The Hammer Of God will bore you to death before it knocks your socks off

If you know me at all, you know I love the works of Arthur C. Clarke. As Woody Allen told Diane Keaton in Annie Hall, love isn’t even a strong enough word. I need an entirely new word for how much I love ACC. Yet, I don’t absolutely love everything he’s written. I’m not so blinded by my fandom that I can’t see the flaws in his method. It sometimes seems there are two ACCs, one who writes what we want and, well, one who almost seems like an impostor. Almost.

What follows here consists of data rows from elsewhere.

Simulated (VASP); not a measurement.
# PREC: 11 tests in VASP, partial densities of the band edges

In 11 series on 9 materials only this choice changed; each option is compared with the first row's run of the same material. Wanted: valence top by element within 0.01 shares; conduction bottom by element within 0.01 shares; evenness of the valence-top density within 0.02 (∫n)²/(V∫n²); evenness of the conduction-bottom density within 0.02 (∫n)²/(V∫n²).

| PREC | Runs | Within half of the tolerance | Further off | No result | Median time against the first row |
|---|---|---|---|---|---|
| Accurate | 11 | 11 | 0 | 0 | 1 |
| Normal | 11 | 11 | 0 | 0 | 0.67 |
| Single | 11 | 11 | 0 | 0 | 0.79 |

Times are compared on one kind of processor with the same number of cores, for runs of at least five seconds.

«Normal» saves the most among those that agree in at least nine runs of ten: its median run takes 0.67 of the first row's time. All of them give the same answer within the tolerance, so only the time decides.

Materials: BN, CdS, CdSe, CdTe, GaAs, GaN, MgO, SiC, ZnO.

The Hammer Of God is a balanced mixture of these two ACCs. For the first half of the book, one catches glimpses of the world-building that made Rendezvous with Rama such a compelling read, but for the most part it’s a dud. The first half is mostly filler. He probably could have cut 60% of it, but even with the first half intact, this is a very short novel. It’s a one-day read, maybe two.
On the other hand, the second half of the book is more than worthwhile. I’m sure that’s the half which interested Spielberg when he optioned the book into a movie. Why his production company made Deep Impact instead, I’ll never know.
“I have great faith in optimism as a guiding principle.”
A little background: humans are living not just on Earth, but on the moon and Mars. One of the world’s fastest growing religions has been started by a woman who, inspired by a tour of duty in Desert Storm, decided to combine Christianity and Islam into something new. Partly because Chrislam isn’t as prude as most religions when it comes to sex and other modern desires, it becomes popular pretty quickly. When Earth receives what appears to be a deliberate radio signal from another star system, Chrislamists preach it’s a message from God. In the same way paranormal investigators unwittingly construct tools to give them the false positives they’re looking for, Chrislamists use special methods to insure they get exactly the message they want to extract from the signal. More on these bozos later.
ACC recycles ideas. Since this is the guy who first wrote about the geostationary satellites we rely on today for communications, can you blame him? In Hammer of God more than 90% of all asteroids and comets in the solar system have been cataloged by SPACEGUARD. Does that program sound familiar? It’s because he made it up in Rendezvous with Rama, but in the years between that novel and Hammer, it became a reality. In Hammer, he writes about the real SPACEGUARD, interestingly enough, rather than the one he imagined. Nevertheless, it’s an amateur astronomer living on Mars who originally detects a doomsday asteroid on a collision course with Earth. 
(The real world implications are frightening. Consider: in the next thousand years, a catastrophic collision is expected to occur on Earth, the moon, or Mars. If you plan on staying on Earth for the rest of your life, as most of us will no doubt have to do, this is more or less like being forced to play spin the bottle with a loaded gun and only three players.)
Thankfully, there’s a spacecraft within rendezvous distance of the doomsday asteroid (the same thing happened in Rendezvous with Rama), which scientists dub Kali, after the goddess of destruction. Astronauts plan to touchdown on the asteroid and attach a thruster system known as ATLAS, which will nudge Kali out of its current trajectory. ATLAS, however, requires a mindbogglingly large amount of fuel, which takes a month to acquire. By the time they get it, Kali is within the orbit of Mars—frighteningly close to the homeworld. No worries, though, because things seem to be smooth sailing once they get their fuel. The astronauts land on Kali, attach ATLAS, turn the system on and, surprise-surprise: it’s been sabotaged by Chrislamists. It turns out they believe only God should decide whether or not the asteroid collides with Earth.

This is when the book gets good. And I mean really good. The astronauts devise one plan after another, only to encounter problems left and right. The scientists and politicians back on Earth decide to take out an insurance policy: a hastily constructed nuke which they plan to fire at the asteroid when all is lost. If the astronauts succeed, the scientists will simply send a deactivation signal. If the astronauts fail, they’ll allow the nuke to continue as planned. As you can imagine, things don’t work out as simply as that.
I’m tempted to tell readers of The Hammer of God to start at its halfway point. They shouldn’t. The second half really is worth the first half.